Israel's Olmert dodges jail time in graft case
A Jerusalem court on Monday handed former Israeli prime minister Ehud Olmert a US$19,000 fine and a suspended jail sentence for graft, Israeli media reported.
A Jerusalem court on Monday handed former Israeli prime minister Ehud Olmert a US$19,000 fine and a suspended jail sentence for graft, meaning he will serve no jail time, Israeli media reported.
The Jerusalem District Court sentenced the former premier to a one year jail sentence suspended for three years and fined him 75,300 shekels (US$19,200), the reports said.
Reading the 27-page ruling, Judge Mussiya Arad said Olmert was guilty of a “grave and absolute conflict of interest” and that the gravity of the case required “a practical response,” Israeli public radio reported.
On July 10, the court found Olmert guilty of breach of trust in a closely watched corruption case, but cleared him on two other charges, in a verdict he himself declared was just.
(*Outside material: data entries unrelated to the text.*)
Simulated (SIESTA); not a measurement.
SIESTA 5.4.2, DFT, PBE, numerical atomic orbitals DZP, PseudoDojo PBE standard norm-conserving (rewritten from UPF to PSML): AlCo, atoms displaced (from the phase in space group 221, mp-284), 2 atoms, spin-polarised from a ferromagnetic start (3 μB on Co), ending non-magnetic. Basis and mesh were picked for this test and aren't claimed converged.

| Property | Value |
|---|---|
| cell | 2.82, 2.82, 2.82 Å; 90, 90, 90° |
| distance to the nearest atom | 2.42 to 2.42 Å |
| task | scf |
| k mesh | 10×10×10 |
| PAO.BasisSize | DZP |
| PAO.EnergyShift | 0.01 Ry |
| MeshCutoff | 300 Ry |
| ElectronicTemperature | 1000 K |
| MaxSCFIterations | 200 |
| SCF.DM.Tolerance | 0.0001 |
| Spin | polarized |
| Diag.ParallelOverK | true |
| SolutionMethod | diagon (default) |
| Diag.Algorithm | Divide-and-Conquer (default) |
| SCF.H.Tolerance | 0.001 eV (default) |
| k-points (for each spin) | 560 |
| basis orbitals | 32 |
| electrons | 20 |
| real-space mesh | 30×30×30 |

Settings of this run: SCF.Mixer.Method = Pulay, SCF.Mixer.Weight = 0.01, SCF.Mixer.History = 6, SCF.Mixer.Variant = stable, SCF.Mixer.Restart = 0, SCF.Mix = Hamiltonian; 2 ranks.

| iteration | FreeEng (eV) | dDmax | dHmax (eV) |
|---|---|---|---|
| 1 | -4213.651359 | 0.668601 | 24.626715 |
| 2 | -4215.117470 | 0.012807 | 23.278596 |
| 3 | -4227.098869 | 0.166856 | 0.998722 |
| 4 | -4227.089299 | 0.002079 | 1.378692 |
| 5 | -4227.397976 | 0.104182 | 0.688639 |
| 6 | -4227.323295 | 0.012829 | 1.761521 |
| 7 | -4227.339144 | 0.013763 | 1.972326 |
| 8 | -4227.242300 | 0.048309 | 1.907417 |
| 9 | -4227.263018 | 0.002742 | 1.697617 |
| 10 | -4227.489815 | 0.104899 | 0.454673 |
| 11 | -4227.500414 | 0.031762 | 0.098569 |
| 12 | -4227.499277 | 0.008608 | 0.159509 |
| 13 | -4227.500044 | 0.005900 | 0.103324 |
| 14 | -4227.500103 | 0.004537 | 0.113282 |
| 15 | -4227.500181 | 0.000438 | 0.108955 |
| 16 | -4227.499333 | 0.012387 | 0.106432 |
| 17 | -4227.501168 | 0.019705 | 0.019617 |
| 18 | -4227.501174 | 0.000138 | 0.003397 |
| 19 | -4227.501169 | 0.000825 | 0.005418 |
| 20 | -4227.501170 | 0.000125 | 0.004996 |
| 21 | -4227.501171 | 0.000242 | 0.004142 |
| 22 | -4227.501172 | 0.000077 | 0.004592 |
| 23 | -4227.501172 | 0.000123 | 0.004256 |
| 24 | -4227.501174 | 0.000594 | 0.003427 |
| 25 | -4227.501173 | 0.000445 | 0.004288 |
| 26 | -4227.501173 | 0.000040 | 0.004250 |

The conviction related to favours that Olmert granted a former colleague while he was serving as the trade and industry minister and could have seen him face a jail term of up to three years.
Olmert was mayor of Jerusalem from 1993 to 2003, after which he served as a cabinet minister, holding the trade and industry portfolio as well as several others, before becoming premier in 2006.
He led the centre-right Kadima party into government, but resigned from the premiership in September 2008 after police recommended that he be indicted in several graft cases.
Olmert still faces a second trial over allegations he accepted bribes during his time as Jerusalem mayor to pave the way for the construction of the city’s massive Holyland residential complex.